Thursday, August 22, 2013

Tapestry of Fortunes and Greens

When I worked for Williams-Sonoma, a thousand years ago, I'd walk from Ghirardelli along the water and over the hill to Fort Mason. I'd get in line at Greens To Go, consider the salads and the sandwiches while the line inched forward but always order the same thing: black bean chili in a heavy paper cup. I'd take it outside, sit by the water, and feel lucky to work in San Francisco even on those days that I hated my job.

This week my dear friend Sylvie is visiting San Francisco, where she, too, worked a thousand years ago. We went to Greens and there was no line at all. (This worried me: there should be a line.)

We bought Tassajara Rice Bowls (chili spooned over rice, why did it take Greens so long to come up with THIS?) and goat cheese-fig pizza (with flash-fried basil leaves), corn-tomato salad, and lots of peanut butter cookies and then we ate by the water, listening to the waves lap against the piers, and trying to ignore the droning helicopters hovering over the America's Cup boats. A lone, fluffy grey gull watched us with beseeching eyes.

Walking back to the car I spotted a pencil on the ground, a yellow Ticonderoga, new, unmarked, and sharpened to a perfect point. I bent down to get it and held it up. "There is nothing wrong with this pencil," I said. "Look at it!" Sylvie raised her eyebrows but I tucked it into my bag anyway.
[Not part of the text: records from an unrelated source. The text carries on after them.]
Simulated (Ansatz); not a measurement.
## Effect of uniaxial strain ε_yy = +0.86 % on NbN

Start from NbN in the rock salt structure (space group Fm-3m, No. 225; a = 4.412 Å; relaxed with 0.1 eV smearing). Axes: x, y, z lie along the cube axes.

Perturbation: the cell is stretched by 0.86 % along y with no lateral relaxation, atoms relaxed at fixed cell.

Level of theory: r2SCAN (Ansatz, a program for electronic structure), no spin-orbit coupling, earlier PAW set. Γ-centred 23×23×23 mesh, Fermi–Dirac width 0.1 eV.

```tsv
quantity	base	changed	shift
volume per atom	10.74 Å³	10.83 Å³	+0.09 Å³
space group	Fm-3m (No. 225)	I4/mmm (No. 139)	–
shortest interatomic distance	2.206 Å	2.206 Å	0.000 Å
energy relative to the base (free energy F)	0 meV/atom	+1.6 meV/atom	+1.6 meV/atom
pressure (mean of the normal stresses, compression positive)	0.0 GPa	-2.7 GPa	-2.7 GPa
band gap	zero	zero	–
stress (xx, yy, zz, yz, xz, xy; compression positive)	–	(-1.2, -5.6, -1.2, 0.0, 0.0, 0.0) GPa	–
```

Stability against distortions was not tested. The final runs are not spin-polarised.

We said our goodbyes and I stopped at a bookstore where the new Elizabeth Berg was waiting. Bought the book, headed home, and started the book right away. In the first few pages, the narrator, Cece, asks her mother's friend Cosmina to tell her fortune:

" ' Your task will be to learn in what direction to look for life's great riches, and not to deny the veracity of your own vision.'

I stared at her and whispered, 'What does veracity mean?'

She leaned forward and whispered back, 'Truth.' "

I never mark books but I couldn't help it. I had to get the yellow Ticonderoga and to lightly, lightly underline these words. Life's great riches. Sitting beside the water with the city at our backs, rice bowls warming our hands, sharing the easy conversation that comes with a thirty-year friendship. Life's great riches.